The need to build a strong automation strategy to meet DevOps objectives
Enterprises
have taken to digital transformation in a big way in order to meet the rising
customer demand for better products and services. The need of the hour for them
is to remain competitive by reaching the market faster with quality products.
In fact, pursuing the latter objective holds much more significance in meeting
customer expectations. Given the plethora of choices customers have they may
like to expand the product range and try out new offerings.
However,
the products they are likely to stick with will be the ones that are well
tested and quality assured. The advent of DevOps has been to address the twin
supposedly opposite objectives of ensuring faster product cycles and quality.
The thought process behind DevOps is to include all the stakeholders in an
enterprise, namely Development and Operations to include ‘quality’ into their
rigmarole. As a successor to Agile, DevOps goes a step further in following testing
as a part of the development sprint.
DevOps
talks about continuous integration and delivery of products through continuous
testing. According to this approach, a product needs to be evaluated on the
yardstick of quality throughout its usage cycle. Thus, not only a product
should go through rigorous quality testing during its development phase but
even when it is being used by the customers. As applications become more
complex they are needed to be updated from time to time. And carrying out such
upgrades in real time is one of the crucial features of continuous testing a la
DevOps.
The
demands of faster release cycles and continuous testing have necessitated the
use of DevOps test automation.
However,
DevOps test automation can go
wrong as well if not followed through by using the right automation strategy.

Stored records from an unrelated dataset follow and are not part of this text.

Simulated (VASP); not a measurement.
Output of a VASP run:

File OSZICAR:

Besides, the initial costs of automated DevOps
testing can be intimidating for enterprises. Many organizations end up
spending a considerable amount of time, money and effort in implementing the
automation of DevOps quality assurance. However, when it comes to realizing the
fruits of DevOps they often end up getting scalded. The objective should be to
build a strong automation strategy to address the need for continuous
integration and delivery.
Why is a strong automated DevOps quality assurance strategy
needed?
Realize CI/CT goals: To achieve a faster product development cycle, the code must be
tested throughout the SDLC phase and beyond. Only test automation can achieve
repetitive testing of variables across systems, platforms, frameworks,
browsers, geographies and networks.
Reduces QA costs: Notwithstanding the high initial cost of deploying a suite of test
automation software, it can have myriad advantages. These range from the reuse
of scripts and the requirement of fewer testers to a better identification and
elimination of glitches, and increasing the throughput.
To set the right test cases: It is not possible to automate every single
process. The key is to identify the areas and processes where the automation of
DevOps software testing can bring viable results. Moreover, keyword based tests
can work better and faster as opposed to a complex script based test automation
software. The areas that are needed to be chosen as test cases can cover
repetitive tests, high risk, large data sets, and testing across browsers,
platforms, and environments.
Early testing: DevOps testing specialists can write test scripts
alongside developers. This results in an early detection of bugs and subsequent
cost savings due to the absence of any rework. On the other hand, the late
detection of bugs can result in significant cost escalation in altering the
code from scratch.
Future proofing: Many times, DevOps testing
specialists change the testing architecture or the tool to meet the
testing requirements of the day. This can have an impact on the costs. The test
automation process should choose a tool that is platform agnostic.
Transparency: Test automation includes the use of a better reporting mechanism.
The scripts, variables, objectives and outcomes are shared across the dashboard
leading to transparency. The test results, be it in the form of a success or
failure, are available for viewing by each and every stakeholder.
Conclusion
By
adopting the right automated DevOps
testing strategy, quicker product development and deployment
cycles can be achieved at cost effective rates. The challenge is to write
automated test scripts that stay relevant over a period of time.